The NCI High Performance Computing (HPC) and High Performance Data (HPD) Platform to Support the Analysis of Petascale Environmental Data Collections
Abstract:The National Computational Infrastructure (NCI) has co-located a priority set of national data assets within a HPC research platform. This powerful in-situ computational platform has been created to help serve and analyse the massive amounts of data across the spectrum of environmental collections – in particular the climate, observational data and geoscientific domains. This paper examines the infrastructure, innovation and opportunity for this significant research platform.

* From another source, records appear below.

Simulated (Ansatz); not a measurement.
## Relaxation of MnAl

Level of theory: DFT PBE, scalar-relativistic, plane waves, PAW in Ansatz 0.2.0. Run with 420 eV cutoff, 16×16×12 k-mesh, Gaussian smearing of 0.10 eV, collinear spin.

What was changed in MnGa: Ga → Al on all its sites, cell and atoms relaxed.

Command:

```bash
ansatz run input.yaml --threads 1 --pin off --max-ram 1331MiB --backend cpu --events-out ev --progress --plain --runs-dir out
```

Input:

NCI currently manages nationally significant data collections (10+ PB) categorised as 1) earth system sciences, climate and weather model data assets and products, 2) earth and marine observations and products, 3) geosciences, 4) terrestrial ecosystem, 5) water management and hydrology, and 6) astronomy, social science and biosciences. The data is largely sourced from the NCI partners (who include the custodians of many of the national scientific records), major research communities, and collaborating overseas organisations. By co-locating these large valuable data assets, new opportunities have arisen by harmonising the data collections, making a powerful transdisciplinary research platform
The data is accessible within an integrated HPC-HPD environment - a 1.2 PFlop supercomputer (Raijin), a HPC class 3000 core OpenStack cloud system and several highly connected large scale and high-bandwidth Lustre filesystems.
New scientific software, cloud-scale techniques, server-side visualisation and data services have been harnessed and integrated into the platform, so that analysis is performed seamlessly across the traditional boundaries of the underlying data domains. Characterisation of the techniques along with performance profiling ensures scalability of each software component, all of which can either be enhanced or replaced through future improvements.
A Development-to-Operations (DevOps) framework has also been implemented to manage the scale of the software complexity alone. This ensures that software is both upgradable and maintainable, and can be readily reused with complexly integrated systems and become part of the growing global trusted community tools for cross-disciplinary research.